Pursuant to a series of restructuring transactions contemplated by the Plan, the Company was formed as a new entity, New GGP, Inc., and then subsequently renamed General Growth Properties, Inc. The Company then became the successor to Old GGP. Old GGP became a wholly owned subsidiary of the Company, and stockholders of Old GGP received shares of the Company.
In order to fund a portion of the Plan, GGP entered into investment agreements (collectively, the "Investment Agreements") with affiliates of Brookfield Asset Management, Inc. (collectively, with its designees, as applicable, "Brookfield Investor"), affiliates of Fairholme Funds, Inc. ("Fairholme"), and affiliates of Pershing Square Capital Management ("Pershing Square," and together with Brookfield Investor and Fairholme, the "Plan Sponsors"), pursuant to which the Plan Sponsors, together with Blackstone Real Estate Partners VI L.P. ("Blackstone"), paid, on the Effective Date, $6.3 billion. On the Effective Date, GGP also issued warrants to purchase our common stock to the Plan Sponsors and Blackstone.

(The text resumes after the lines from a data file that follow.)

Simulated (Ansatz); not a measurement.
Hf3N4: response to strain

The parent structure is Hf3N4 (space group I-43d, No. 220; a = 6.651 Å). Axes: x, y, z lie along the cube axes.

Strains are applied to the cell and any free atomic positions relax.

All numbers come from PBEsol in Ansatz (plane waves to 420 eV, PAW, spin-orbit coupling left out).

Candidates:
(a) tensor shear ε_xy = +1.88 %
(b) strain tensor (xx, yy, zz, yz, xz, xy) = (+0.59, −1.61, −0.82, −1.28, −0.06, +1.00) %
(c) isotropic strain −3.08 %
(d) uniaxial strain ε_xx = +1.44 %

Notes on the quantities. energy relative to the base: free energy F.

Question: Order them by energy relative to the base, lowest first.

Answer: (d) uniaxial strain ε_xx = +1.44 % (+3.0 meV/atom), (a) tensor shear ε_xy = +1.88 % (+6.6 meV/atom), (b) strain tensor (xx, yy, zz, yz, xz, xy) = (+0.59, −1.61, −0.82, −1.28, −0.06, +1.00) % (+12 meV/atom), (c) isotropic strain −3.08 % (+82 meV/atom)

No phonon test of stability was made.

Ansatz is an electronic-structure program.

Pursuant to the Investment Agreements, our Board of Directors is required to have nine members, three of whom were designated by Brookfield Investor ("Brookfield Designees") and one of whom was designated by Pershing Square. Pershing Square's right to designate a director only applied to the initial Board of Directors of GGP. Brookfield Investor's right to designate three directors will continue so long as Brookfield Investor beneficially owns at least 20% of our common stock on a fully diluted basis, with such right reducing to two directors if Brookfield Investor beneficially owns between 15% and 20% of our common stock on a fully diluted basis and one director if Brookfield Investor beneficially owns between 10% and 15% of our common stock on a fully diluted basis. Brookfield Investor will have no right to designate a director if it beneficially owns less than 10% of our common stock on a fully diluted basis.
Pursuant to the terms of the Investment Agreements, the Company is obligated to nominate the Brookfield Designees, as part of its slate of directors and use its reasonable best efforts to have such persons elected to the Company's Board of Directors (subject to applicable law and NYSE rules). The Brookfield Designees are subject to such eligibility criteria as are applied in good faith by the Nominating and Corporate Governance Committee of the Company and the Board of Directors to other candidates. See "Director Nomination Process" below.
The Brookfield Investor may designate a Brookfield Designee's replacement upon the death, resignation, retirement, disqualification or removal from office of such designee. In addition, subject to applicable law and NYSE rules, the Brookfield Designees must have proportional representation on any committee of the Board of Directors, except for special committees established for potential conflict of interest situations involving Brookfield Investor or any affiliate thereof, and except that only designees who qualify under the applicable rules of the applicable stock exchange or the SEC may serve on committees where such qualification is required.
In accordance with the Investment Agreements, Messrs. Clark, Flatt and Madon were designated as directors, and Mr. Flatt was designated to serve as the initial chairman of the Company's Board of Directors by Brookfield Investor. Mr. Schreiber was designated as a director by Pershing Square.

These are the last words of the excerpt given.